Coupled with vast unemployment and poverty, millions of African Americans were also falsely imprisoned and sold as laborers. From the end of Reconstruction until WWI, falsely imprisoned blacks were leased to small-town entrepreneurs, provincial farmers, and corporations looking for abundant, cheap labor. In addition, fear, intimidation and even death (ownership was one of the primary causes for lynching) were employed against blacks for attempting to secure any type of socioeconomic mobility for themselves and their families. This country was evolving into a world-class economic superpower from the capital generated from slavery and Jim Crow policies and any accumulation of wealth by blacks that decreased the labor force would not be tolerated.

For decades to follow, African Americans continued to be excluded from wealth and opportunity, and their exclusion would only continue with the administration of the New Deal – the greatest expansion of the American middle class in history.

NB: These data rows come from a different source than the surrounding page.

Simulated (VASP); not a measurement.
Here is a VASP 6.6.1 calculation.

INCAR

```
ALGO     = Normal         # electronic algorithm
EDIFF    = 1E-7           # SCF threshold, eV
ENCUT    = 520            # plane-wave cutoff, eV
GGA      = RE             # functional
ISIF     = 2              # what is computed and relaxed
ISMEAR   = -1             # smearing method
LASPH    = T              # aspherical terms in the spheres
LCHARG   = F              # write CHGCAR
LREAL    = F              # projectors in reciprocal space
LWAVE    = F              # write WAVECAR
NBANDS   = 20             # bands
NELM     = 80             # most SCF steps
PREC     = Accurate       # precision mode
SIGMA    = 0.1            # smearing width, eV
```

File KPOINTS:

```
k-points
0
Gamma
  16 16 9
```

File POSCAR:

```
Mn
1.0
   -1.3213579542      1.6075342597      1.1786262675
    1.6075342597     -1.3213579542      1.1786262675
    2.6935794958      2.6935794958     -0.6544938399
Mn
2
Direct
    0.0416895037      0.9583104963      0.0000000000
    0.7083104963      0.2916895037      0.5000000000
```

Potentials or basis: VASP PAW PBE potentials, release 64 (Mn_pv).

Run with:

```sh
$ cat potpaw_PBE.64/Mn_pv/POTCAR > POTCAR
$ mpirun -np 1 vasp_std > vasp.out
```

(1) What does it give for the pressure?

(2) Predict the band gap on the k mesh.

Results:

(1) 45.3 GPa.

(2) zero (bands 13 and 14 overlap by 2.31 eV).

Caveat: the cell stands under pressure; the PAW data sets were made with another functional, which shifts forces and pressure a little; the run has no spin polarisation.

Our country has made tremendous progress, which is evident with the inauguration of President Barack Obama into his second term.  However, the racial wounds and vestiges of centuries of institutional racism and economic oppression remain. In 1865, just after Emancipation, African Americans owned .05% of the nation’s wealth; by 1990 African Americans only owned 1% percent. If wealth is the indicator by which we measure a person, a family, and a community’s economic security, then this stark disparity in wealth gives us insight into why African American communities continue to struggle.

We cannot achieve economic parity until we work to advance policy that explicitly includes African Americans and tackles the centuries of racial economic exclusion.  “Django Unchained” and “Lincoln” have opened the door to having a thoughtful and honest conversation around slavery. Now, we must keep that door open, acknowledge slavery’s economic impacts and discuss real solutions to closing the racial economic divide.